Now it has always bothered me that Lot’s wife didn’t have a name in the Bible. She was only referred to as his wife. I did some research and found from Jewish folklore her name might have been Ildeth, meaning Edith. I find the name Ildeth much more appealing. It just sounds more like a woman of her status to me.
Let me say here my interpretation of Ildeth is my own, deriven from different research I have done on her. I have often wondered about the woman who turned into salt in the Bible, so this writing was a learning experience for me.
It is written by some that Ildeth was a materialistic woman. Her husband was wealthy and she had many luxuries. She must have loved her husband and children, but perhaps she loved her life of wealth and fine materials more. When she was told by the angels to flee the city of sin and perverseness, was her first thought of obedience to God and the safety of her family, or her place in the world? Lot was an important man in Sodom, he had considerable clout. She might have balked at going to a primitive village and living a peasant’s life.
Let me say now, in all fairness to Ildeth, she also might have been reluctant to leave other children behind. The Bible speaks of the sons-in-law who laughed at Lot when he told them they all must flee the city, because God was about to destroy it. To me that means Ildeth surely had married daughters who stayed behind with their husbands, and perhaps even grand children.

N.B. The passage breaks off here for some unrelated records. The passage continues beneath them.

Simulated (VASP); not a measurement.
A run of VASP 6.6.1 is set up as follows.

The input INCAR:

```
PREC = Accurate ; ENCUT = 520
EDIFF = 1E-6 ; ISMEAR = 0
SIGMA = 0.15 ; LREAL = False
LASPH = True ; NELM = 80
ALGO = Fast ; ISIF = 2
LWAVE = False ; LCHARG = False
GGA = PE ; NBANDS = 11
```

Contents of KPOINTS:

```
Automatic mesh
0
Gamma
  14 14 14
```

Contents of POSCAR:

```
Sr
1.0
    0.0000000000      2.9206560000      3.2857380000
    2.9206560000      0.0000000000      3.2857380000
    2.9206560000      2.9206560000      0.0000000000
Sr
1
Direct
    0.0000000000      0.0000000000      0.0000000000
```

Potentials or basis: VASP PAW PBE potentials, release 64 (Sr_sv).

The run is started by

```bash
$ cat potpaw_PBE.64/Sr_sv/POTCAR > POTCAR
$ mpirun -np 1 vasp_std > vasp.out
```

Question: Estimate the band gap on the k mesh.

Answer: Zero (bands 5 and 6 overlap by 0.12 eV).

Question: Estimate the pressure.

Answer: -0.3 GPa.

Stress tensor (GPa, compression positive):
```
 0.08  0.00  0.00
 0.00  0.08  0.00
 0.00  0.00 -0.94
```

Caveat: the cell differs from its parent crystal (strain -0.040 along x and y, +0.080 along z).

Whatever the reason for Ildeth’s disobedience, we can all learn from her mistake. God speaks to us everyday through what I perceive to be angels of a sort. People in our every day lives, who we trust, often advise us and sometimes we do not listen. At other times it is just an inner voice we ignore. We know what we are doing is wrong but it gives us pleasure, much in the way Ildeth might have gotten pleasure from her place in a the world. God speaks to us and tells us we must leave a sinful world behind and not look back, but do we? Not always.
It seems to me Ildeth might not have cared that much about all the horrid sin going on outside of her palatial grounds. She was thinking only of herself and had to look back at all she was giving up. Just as we often look back on our past and long for the luxury of sinful things, and as we return to them once again, our souls are covered in stone and ashes and we become like pillars of salt.
Mercifully, since the days of Ildeth and Lot, God sent us His Only Begotten Son, in order that we might have life again. Though Him we are forgiven if we sincerely ask to be. When we turn our lives over to Jesus and ask him to make us new, the ashes of sin that turned us to salt are washed away and we are reborn, free to live again, and we never, ever, feel the need to look back.